First appearing in South Florida in the 1960s, iguanas are notoriously not cold-tolerant. When they find themselves in rare colder temperatures in Florida—meaning below 40 degrees—the reptiles may “freeze” or become paralyzed by the change and fall from trees. The temporary paralysis has traditionally allowed private pet control companies to safely remove them.
But the change in temperature means that iguanas are able to stay active longer into the winter—unlike previous years, where cold fronts would force them into a hibernation-like state.
“This means more burrowing, climbing, and getting into man-made structures, including electrical subsystems, where they are big enough to cause power outages if they come in contact with the right elements,” Savage added.
The associate professor explained that one reason iguanas may be more successful at causing these power outages than other animals, like raccoons and birds, is by virtue of their large size and good climbing skills.

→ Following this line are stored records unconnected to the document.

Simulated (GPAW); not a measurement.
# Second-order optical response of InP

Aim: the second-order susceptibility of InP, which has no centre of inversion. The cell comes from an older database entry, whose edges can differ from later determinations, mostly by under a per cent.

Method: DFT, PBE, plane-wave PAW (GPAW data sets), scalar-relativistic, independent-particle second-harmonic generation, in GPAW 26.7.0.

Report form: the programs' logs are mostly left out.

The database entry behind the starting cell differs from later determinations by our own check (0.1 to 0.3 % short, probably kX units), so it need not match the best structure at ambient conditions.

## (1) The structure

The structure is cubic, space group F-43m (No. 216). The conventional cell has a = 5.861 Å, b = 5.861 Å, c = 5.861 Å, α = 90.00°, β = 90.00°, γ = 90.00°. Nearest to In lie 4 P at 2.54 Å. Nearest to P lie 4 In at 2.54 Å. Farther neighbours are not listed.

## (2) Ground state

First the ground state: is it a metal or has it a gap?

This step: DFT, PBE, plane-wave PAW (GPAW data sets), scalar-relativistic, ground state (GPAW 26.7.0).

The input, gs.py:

Kerr, the city spokesperson, told The Daily Beast that LWB Electrical Utility—the city’s own electrical service—has improved their power grids to be able to handle the weight of birds and sometimes even raccoons. But the sheer size of green iguanas allows them to make a connection with two parts of the electrical system—which is likely what has been causing the string of power outages. (Oftentimes, an iguana that finds itself caught in a power grid will die from electrocution.)
“It’s so frustrating—and honestly, these iguanas are a nightmare,” Kerr told The Daily Beast. “We are doing everything in our power to correct the problem. We’re not just ignoring it—but it is such an extremely Florida problem to have.”
The city may be making efforts to mitigate the iguana problem, but it is also urging residents not to take matters into their own hands and kill them on their property (even if it is technically legal in Florida). Kerr asked for residents to instead call private professionals.
“Normally this time of year, we would be giving residents a warning that iguanas are falling because they are frozen,” the city spokesperson added. “But this year, we are dealing with an iguana power outage problem and urging residents not to try to handle the problem themselves.”
The problem in Lake Worth Beach may seem like a quirky manifestation of the larger array of threats posed by climate change in Florida, which were singled out by the United Nations in its report on climate disaster earlier this year. Sea levels are rising by an average of roughly one inch every three years, and more frequent tidal flooding is a bonafide menace.
But as further climate disruption looms, even those theoretically standing to profit from the iguana problem in locales like Lake Worth Beach are calling for a more robust, public solution.
“We need to focus city funds and programs on removing iguanas—and not just let it fall on private companies to remove them,” Harold Antonio Rondan, an iguana trapper, told The Daily Beast. “We need to wage war on the iguanas, you know?”